We had planned on taking a day trip to London during this trip. A plan that seemed like a great idea at the time. We booked our Eurostar tickets- only 2 hours on the train, the chance to get a taste of London, why not? Well, as our trip progressed, the weather outlook for London looked progressively worse, ending up at 45 degrees and rain for the day of our visit. At this point, Mom throws down the gauntlet as only Moms are allowed to do: She’s not going to London to freeze and get wet. How can I argue with that? Had she not said that, honestly, we would have been in London, wet and cold, because well, this was The Plan! Instead of rain in London, we enjoyed a bright, sunny day in Versailles, seeing the chateau in all its over-the-top splendor. Good call Mom.
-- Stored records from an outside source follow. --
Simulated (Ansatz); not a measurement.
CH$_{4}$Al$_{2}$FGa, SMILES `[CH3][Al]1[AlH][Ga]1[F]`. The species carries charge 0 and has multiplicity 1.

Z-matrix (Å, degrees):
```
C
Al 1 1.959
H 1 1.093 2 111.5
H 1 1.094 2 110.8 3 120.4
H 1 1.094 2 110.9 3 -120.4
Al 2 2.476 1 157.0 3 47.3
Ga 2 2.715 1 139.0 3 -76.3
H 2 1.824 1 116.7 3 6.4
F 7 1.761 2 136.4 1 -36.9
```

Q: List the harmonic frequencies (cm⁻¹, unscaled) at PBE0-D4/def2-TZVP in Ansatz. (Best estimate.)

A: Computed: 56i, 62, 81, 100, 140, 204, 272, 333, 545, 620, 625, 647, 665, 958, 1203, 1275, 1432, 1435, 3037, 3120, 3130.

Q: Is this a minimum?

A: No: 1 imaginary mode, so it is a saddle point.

The moral of the story is not to go on your trip with no plans, reservations or idea of what you want to see. Instead, it is to have those plans, but let your trip mold those plans. Some of my best memories of this trip are that day in Versailles, the Notre Dame sing-a-long and watching the little boys sailing boats in the Luxembourg Gardens where we took a break one day. Slow down, don’t just take in the sights but really see your destination, you won’t regret it. P.S. We went back to that café across from Notre Dame again. I highly recommend the Nutella crepe accompanied by a nice glass of rosé from Provence!
Our family suffered a few blows in the last year losing several loved ones over a short time period. This circumstance made us particularly sensitive to the fact that none of us are going to be around forever. With this in mind, my mom and I decided that there was no time like the present for her first trip to Europe, with me as her personal travel guide. I picked Paris as the destination. To me, there is no more quintessentially European city. Since I was leading the way, it didn’t hurt that I’d been to Paris several times in the past and could speak passable tourist-French.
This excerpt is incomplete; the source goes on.